[website] Inconsistent pagination
I have a simple function to get links from Kaikki when given a word, an edition and a target language that I just realized it does not work because the pagination is sometimes (most of the time), language-dependent.
Consider:
- https://kaikki.org/dictionary/German/meaning/R/Ro/Rock.html
- https://kaikki.org/dictionary/English/meaning/R/Ro/Rock.html
- https://kaikki.org/elwiktionary/Greek/meaning/τ/τρ/τρέχω.html
- https://kaikki.org/dictionary/Greek/meaning/τ/τρ/τρέχω.html
but, and this is what happens for any other language that I tried other than those two:
- https://kaikki.org/dewiktionary/Deutsch/meaning/R/Ro/Rock.html
- https://kaikki.org/dewiktionary/Neugriechisch/meaning/τ/τρ/τρίτος.html
instead of German/Greek.
It makes sense for English, but why does Greek have the language names in English?
I would rather see English used everywhere instead of changing Greek for Ελληνικά in the Greek edition, but I am not entirely unbiased. Let me know what you think. It should be possible, otherwise I don't know how the Greek edition does it...
I am aware that I can use the "All%20languages%20combined" at that position, but it adds noise when it comes to debugging.
It would also be nice to change dictionary to enwiktionary but iirc that was rejected in some other issue.
lang_name at here https://github.com/tatuylonen/wiktextract/blob/01fc53eff7d40fa7187e656439d58bed1692d32e/src/wiktextract/extractor/el/page.py#L117
should use the language section title text or change this line: https://github.com/tatuylonen/wiktextract/blob/01fc53eff7d40fa7187e656439d58bed1692d32e/src/wiktextract/extractor/el/page.py#L311
to code_to_name(lang_code, "el")
Or the other editions should have used the English language names instead of native language names. Either way, I don't think it's too late to change the Greek one (instead of changing a bunch of other extractors).
Ok, turns out changing the Greek edition to use Greek names is more annoying than I thought, I'll do it later when I have time.

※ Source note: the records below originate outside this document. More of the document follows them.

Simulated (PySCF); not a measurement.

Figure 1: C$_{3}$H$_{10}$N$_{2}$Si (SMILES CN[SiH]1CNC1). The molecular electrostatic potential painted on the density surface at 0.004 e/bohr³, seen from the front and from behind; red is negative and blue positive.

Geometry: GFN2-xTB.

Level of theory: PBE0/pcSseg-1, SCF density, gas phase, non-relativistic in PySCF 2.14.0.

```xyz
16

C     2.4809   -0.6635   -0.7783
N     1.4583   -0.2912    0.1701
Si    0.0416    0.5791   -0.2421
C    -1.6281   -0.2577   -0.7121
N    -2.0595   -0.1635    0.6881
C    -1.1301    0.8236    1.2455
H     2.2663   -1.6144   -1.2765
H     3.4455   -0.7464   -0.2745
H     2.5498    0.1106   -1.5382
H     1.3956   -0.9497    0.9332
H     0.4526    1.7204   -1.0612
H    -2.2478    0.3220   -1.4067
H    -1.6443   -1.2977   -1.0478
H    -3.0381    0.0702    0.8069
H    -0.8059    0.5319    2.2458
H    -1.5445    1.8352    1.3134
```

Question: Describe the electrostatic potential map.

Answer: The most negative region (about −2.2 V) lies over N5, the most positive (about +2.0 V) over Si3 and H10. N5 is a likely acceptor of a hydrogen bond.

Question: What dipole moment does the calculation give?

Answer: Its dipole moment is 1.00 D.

EDIT: Or for consistency with the original edition we could change the data (which is presented in English) into English.
This field is defined to have localized name... https://github.com/tatuylonen/wiktextract/blob/01fc53eff7d40fa7187e656439d58bed1692d32e/src/wiktextract/extractor/el/models.py#L234
I guess I saved the original localized name to lang field probably because the language code is converted from language name or template argument, but some language names may not be able to be converted to a code, and add the original text is slightly better than an "unknown" value.
Yeah, I copy pasted that from your extractors so the description was left. Of course didn't notice that at the time or register what it would mean.